On 3/26/2011 8:50 PM, Patrick Doyle wrote:
Hi Folks, I'm looking for a US distributor for a Balloon Board (http://www.balloonboard.org/) or it's equivalent -- perhaps one of you may have designed and sell your own equivalent. Basically, I'm looking for a standalone board with a processor (with it's associated flash& SDRAM) and an FPGA. I'm not terribly picky about the FPGA -- any reasonable Xilinx or Altera device should suffice. Does anybody on this list have any recommendations? I would prefer to buy from a gEDA supporter, and it will be logistically easier if I can purchase from someplace in the US. Thanks for any pointers. --wpd
Patrick,I don't see where you responded to any of the replies to your post. Did you find something that met your needs?

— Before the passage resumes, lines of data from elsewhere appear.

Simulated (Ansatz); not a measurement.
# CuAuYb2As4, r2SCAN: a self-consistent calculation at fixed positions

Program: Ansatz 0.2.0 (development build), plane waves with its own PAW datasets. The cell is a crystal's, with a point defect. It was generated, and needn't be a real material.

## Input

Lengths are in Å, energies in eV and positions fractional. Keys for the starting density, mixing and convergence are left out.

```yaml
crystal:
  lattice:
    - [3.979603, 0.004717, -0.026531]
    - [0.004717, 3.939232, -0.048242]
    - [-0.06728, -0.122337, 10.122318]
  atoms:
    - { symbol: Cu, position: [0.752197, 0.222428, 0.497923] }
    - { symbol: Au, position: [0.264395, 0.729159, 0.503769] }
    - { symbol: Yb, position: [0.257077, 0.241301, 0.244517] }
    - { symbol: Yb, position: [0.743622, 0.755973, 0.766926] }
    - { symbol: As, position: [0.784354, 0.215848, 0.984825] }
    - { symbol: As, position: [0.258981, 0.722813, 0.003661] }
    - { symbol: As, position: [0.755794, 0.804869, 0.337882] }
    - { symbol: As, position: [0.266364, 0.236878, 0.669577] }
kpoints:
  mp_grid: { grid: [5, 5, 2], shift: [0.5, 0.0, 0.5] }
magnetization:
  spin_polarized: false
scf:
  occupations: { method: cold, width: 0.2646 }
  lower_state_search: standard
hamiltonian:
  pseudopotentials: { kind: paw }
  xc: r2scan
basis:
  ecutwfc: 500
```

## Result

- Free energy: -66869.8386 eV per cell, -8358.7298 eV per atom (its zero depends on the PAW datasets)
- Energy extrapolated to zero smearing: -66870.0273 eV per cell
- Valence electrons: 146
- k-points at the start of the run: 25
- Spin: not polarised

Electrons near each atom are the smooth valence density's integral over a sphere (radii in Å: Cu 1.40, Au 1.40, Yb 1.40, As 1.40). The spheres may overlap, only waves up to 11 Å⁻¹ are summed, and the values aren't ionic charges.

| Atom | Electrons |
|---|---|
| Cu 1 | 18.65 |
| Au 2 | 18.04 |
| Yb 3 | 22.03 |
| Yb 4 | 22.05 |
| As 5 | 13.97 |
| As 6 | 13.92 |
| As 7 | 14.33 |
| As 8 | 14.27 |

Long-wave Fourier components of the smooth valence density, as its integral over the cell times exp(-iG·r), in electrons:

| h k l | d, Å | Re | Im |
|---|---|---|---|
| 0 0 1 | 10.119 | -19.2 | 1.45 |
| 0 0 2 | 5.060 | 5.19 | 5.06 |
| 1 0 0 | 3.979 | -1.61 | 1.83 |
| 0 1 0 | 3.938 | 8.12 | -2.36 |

I am considering laying out a design that would include a Freescale Kinetis device and an FPGA. I am in the US and this would be an open source design using open source tools.
I haven't picked the details yet, but I have a preference for the Silicon Blue FPGAs. They only make small versions, but they are very, very low power which is my goal.
I had not been planning to include external RAM, but the K60 has a DDR interface and can be included easily. I assume that if you need that much RAM it means you intend to run Linux on it. Is that right? I don't know if Linux is ported to the K60, but I expect it would not be at all difficult to do since the K60 is an ARM CM4 (CM3 + DSP and SIMD instructions).
Does this sound interesting to you?I also have an interest in testing the Green Arrays GA144 multiprocessor. This device has 144 processors running at 666 MIPS each consuming less than a Watt with all running full bore. They are async processors and stop on a dime when waiting for input dropping power consumption to virtually nothing (100 nW per processor) able to resume processing at full speed in a fraction of a ns. They just need to identify a killer app and these devices will take off. The one aspect that may turn off a lot of potential users is the tiny on-chip memory, only 64 words in each processor. But external memory can be connected of course. This chip is not programmed in C, so you can do a lot more with very little memory. I think of it more like an FPGA than an MCU. A Field Programmable Processor Array, FPPA.